Language change proposal

Richard A. O'Keefe ok@REDACTED
Mon Nov 3 02:48:38 CET 2003


I wrote that:
> One of the long term goals for Erlang is that it should support Unicode;

Note that this wasn't a _recommendation_, it was a straightforward
report of fact.  Jonas Barklund's "es_std_0.6.ps" states plainly in
section 3 that "Standard Erlang" uses Unicode.  As it happens, I DO
recommend that Erlang should support Unicode, but it wasn't me that
said it back in 1998.

Joachim Durchholz <joachim.durchholz@REDACTED> wrote:,
	This is something that I'd advise against.
	...
	1) If somebody gives me software to maintain, I might hit a,
	say, Chinese glyph somewhere.  I'd have to download the proper
	font just to be able to look at the sources.

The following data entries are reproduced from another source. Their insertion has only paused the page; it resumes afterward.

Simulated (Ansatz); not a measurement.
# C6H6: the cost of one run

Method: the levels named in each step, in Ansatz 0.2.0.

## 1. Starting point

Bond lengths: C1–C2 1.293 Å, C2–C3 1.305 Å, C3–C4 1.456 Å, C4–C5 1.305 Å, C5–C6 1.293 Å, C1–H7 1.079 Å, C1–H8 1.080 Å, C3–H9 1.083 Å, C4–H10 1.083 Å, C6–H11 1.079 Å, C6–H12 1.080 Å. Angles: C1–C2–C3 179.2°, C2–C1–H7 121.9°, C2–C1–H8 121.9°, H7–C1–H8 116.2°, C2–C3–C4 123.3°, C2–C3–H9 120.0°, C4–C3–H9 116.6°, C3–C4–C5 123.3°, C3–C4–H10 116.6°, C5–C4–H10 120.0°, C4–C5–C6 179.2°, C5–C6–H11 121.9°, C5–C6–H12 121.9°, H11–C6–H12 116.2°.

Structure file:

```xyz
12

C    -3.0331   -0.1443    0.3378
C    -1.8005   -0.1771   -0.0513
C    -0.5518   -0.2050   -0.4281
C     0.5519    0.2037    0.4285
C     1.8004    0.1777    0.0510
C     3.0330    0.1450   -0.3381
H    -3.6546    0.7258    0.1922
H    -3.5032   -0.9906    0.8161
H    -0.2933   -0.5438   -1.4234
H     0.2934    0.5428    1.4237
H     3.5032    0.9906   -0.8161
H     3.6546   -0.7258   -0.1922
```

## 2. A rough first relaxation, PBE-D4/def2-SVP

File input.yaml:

es_std_0.6.ps describes \u escapes exactly like Java/C++/C99.
This means that it is quite untrue that you would need special fonts
to look at sources.  (Not that suitable free fonts haven't been available
for several years now, ...)  Not that the result would be particularly
readable, but then, if I gave you source code full of identifiers like
"waea", "tuhituhi", "kupenga", "tiimata", and so on, you wouldn't find
that particularly readable despite it using none but ASCII letters.

You cannot realistically maintain software in a language you can't at
least read, which of course is why Chinese Erlang programmers should be
allowed to use Chinese words.

	2) There are many glyphs that look the same.  For example, that
	"a" letter might actually have an entirely different encoding
	since it's from the Russian alphabet.
	
True: U+0430 CRYLLIC SMALL LETTER A.  It's not clear how much of a 
problem this is in practice.  In any case, since people expect to work
with XML, this is a problem Erlang *has* to live with somehow.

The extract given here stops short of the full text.